According to Laboratory Technician Richard Jones, who is heavily involved with the project, it was conceived to protect and preserve educational artifacts, especially from Sanders and Olmstead. This was due to the renovations scheduled for this summer.

Since then, the project has been joined by dozens of other faculty, former faculty, staff members and students.

The project started in February of this year when two students, Michael Hughes ’14 and Emily Omrod ’16, were recruited as interns to create a website that will document the narratives that go along with the artifacts.

Omrod called it an amazing opportunity to learn more about and be involved with Vassar’s educational history.

“I get to read documents from the founding of Vassar. I love learning about these objects that are an important part of Vassar’s history. It’s fascinating to compare Vassar in the 1890s to now. So much has changed and yet, the passion of the students is still the same,” she said, emphasizing the continuity of the College’s history.

Jones, along with Administrative Assistant of the College Lois Horst have been involved in preserving and displaying many of the College’s historical items, including the Natural History Museum in Ely Hall. Jones wrote in an emailed statement, “[It was] natural that we get involved in the Vassar College Artifacts Project.”

Jones has been heavily involved in cataloging, assessing, cleaning and packing up collections from the attic of Sanders and Olmstead, which have accumulated more than 100 years of equipment that needs to be moved for renovations.

Through this project, numerous educational artifacts from different departments have been restored and preserved, including: an original Morse telegraph saved from Sanders Physics, glass replicas of jellyfish and other organisms crafted in the early 20th century by world-renown glass makers Rudolph and Leopold Blaschka, saved from the renovation of Swift Hall.
One of the important artifacts re-discovered in the attic of Sanders Physics building is the blink comparator, an astronomical instrument. According to Professor of Astronomy Fred Chromey, it is one of the only two still in existence in the United States.

The VCAP website mentions that it is unusual for a small liberal arts college to have such an expensive device: “The larger research universities—Stanford, Harvard, Chicago—all had them at one time, but for a place the size of Vassar, that was remarkable.”

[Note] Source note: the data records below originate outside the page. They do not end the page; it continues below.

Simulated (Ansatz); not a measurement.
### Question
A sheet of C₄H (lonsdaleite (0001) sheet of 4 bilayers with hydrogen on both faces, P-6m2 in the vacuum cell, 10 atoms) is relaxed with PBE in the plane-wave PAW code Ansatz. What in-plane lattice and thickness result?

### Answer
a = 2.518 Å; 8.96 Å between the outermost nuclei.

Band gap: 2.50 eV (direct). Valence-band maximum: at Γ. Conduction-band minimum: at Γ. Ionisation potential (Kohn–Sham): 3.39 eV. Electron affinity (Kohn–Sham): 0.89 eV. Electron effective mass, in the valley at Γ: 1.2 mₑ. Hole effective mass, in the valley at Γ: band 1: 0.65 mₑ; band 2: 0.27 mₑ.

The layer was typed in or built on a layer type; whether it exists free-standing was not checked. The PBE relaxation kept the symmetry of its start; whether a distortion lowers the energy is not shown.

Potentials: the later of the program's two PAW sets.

Also included in the collection is an antique brass telescope that had been used by the celebrated astronomer Maria Mitchell, who taught at Vassar from 1865 to 1888.

According to Senior Lecturer of Science, Technology and Society James Challey, a member of the VCAP committee, “All our astronomy equipment is top of the line because that’s one of the things that made the College famous in its early years.”

Another item of interest is the Zeiss Microscope, which was donated to the college in 1889. It was the first high-powered microscope that the College had received.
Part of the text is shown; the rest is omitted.